Monday, November 22, 2010

Chugging from the Fountain of Bicycle Knowledge

How do I work this thing?

I have purchased various bicycle repair manuals over time in an effort to improve my skills and efficiency when it comes to working on my bikes. Stuff on bicycles works best a certain way, often that certain way is not obvious, and for me figuring out that way and adding that knowledge to my mental tool bag is a kick. From a summary perspective, to gain high-level techniques and some orientation to the world of bicycle wrenching, I rank "The Bicycling Guide to Complete Maintenance and Repair" at number 2, and the Park Tool "Big Blue Book of Bicycle Repair 2nd Edition" at number 1. I think both of these are good at what they are meant for.

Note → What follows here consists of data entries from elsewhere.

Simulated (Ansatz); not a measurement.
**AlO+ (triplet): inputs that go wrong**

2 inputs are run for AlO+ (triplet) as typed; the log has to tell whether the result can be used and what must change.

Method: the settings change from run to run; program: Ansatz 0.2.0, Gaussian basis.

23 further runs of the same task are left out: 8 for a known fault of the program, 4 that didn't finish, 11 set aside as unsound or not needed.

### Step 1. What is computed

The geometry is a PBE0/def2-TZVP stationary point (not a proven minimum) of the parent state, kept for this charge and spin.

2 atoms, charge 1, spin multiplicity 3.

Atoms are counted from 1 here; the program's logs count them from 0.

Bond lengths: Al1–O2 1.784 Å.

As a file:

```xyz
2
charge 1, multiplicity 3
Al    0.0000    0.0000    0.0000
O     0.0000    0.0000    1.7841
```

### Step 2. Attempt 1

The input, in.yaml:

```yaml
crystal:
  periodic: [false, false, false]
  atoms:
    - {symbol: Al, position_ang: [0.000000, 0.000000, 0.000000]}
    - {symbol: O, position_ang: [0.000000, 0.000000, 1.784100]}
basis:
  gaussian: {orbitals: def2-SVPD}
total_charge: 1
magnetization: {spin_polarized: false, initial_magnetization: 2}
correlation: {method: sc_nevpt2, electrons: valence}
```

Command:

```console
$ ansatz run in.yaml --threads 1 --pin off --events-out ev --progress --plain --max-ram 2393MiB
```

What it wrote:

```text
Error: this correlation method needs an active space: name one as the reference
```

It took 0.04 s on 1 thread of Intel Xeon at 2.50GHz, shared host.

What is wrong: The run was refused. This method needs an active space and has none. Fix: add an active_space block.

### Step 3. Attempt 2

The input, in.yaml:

Yet, they leave me wanting more. What they have in completeness they lack in detail. What they have in broad appeal they lack in more complex techniques and explanations. I want more information!

While messing around with the rear derailleur on Yasuko to try to smooth out some of the shifts, I realized what a total rube I am about derailleurs. How do they really work? They look relatively simple, until I started to ponder the motions of a dual-pivoting dual-geared parallelogram that interacts with the physical monstrosity that is a bicycle chain, and my head started swimming. I wanted more information.

This search lead me to "Barnett's Manual DX (7th Edition)" from the Barnett Bicycle Institute. Let me say at the outset, this is not an inexpensive reference, mainly targeted at professionals and people who have completed the various courses and certifications offered by the Institute. I had heard of it before, but thought it would be too detailed (and expensive) for my home wrenching purposes. Then came my derailleur curiosity, which changed that view.

Exploring the page linked in the previous paragraph, I discovered a sample chapter on derailleurs. I downloaded it and started reading. It is, in short, the clearest written, most comprehensive, best organized, more accurate, and most helpful text related to bicycle mechanical function that I have ever read. That chapter alone will cause me to buy that manual. While it is electronic in PDF format with a rather clunky graphical design (usually three strikes in my book), the contents flowed into my brain like sweet waters from the fountain of bicycle knowledge. 

The actual manual is cross referenced and links out to other helpful information not included in the sample chapters, so I wasn't even able to experience it in all its informative glory. But if you are curious about the details of bicycle mechanical functioning and sometimes find yourself scratching your head when intuition and summary books fail, this is probably the solution. Not that burning an entire weekend afternoon twisting the various adjustments and tensions on a rear derailleur without a good result isn't fun. It's just that life is too short for too much fun like that. And now Yasuko's derailleur does what it should. Get up. Go read.

Disclaimer: I have not received any compensation or free stuff for writing this. I don't even own the Barnett's Manual DX 7th Edition yet. I based this on the sample chapter provided free on the web site linked above. Any friends or loved ones reading this review may take it as a hint of what would make me very happy for Xmas, in addition to the White Industries ENO 16t freewheel already on the list.      


  1. Have you borrowed a copy via interlibrary loan? I suspect the Worldcat library will have a copy.

  2. It appears that the Phoenix library has it, though probably not the latest edition, so that should hold you until your very own reference arrives. It would be interesting to compare the technology in the two editions.

  3. Steve, I will check out the PHX library..which is both very interesting architecturally, and sits on top of a deck built directly over the freeway! It's going to be a couple of days before I can get over there though. I'll check the on-shelf status before I head over.

  4. I think it might be worth purchasing the CD version for $140. It would be nice to have the info you need when you need it. I don't have any manuals, I just glean info from the internet.

    Deraillers are my favorite bike part, although I still don't know how to properly adjust them. I'm happy to stick to friction shifting.

  5. RTP, I agree about the CD purchase. I too mine the Interwebs for information, but sometimes find it frustratingly incomplete, misleadingly titled, or wrong. Whereas this manual is the opposite of those.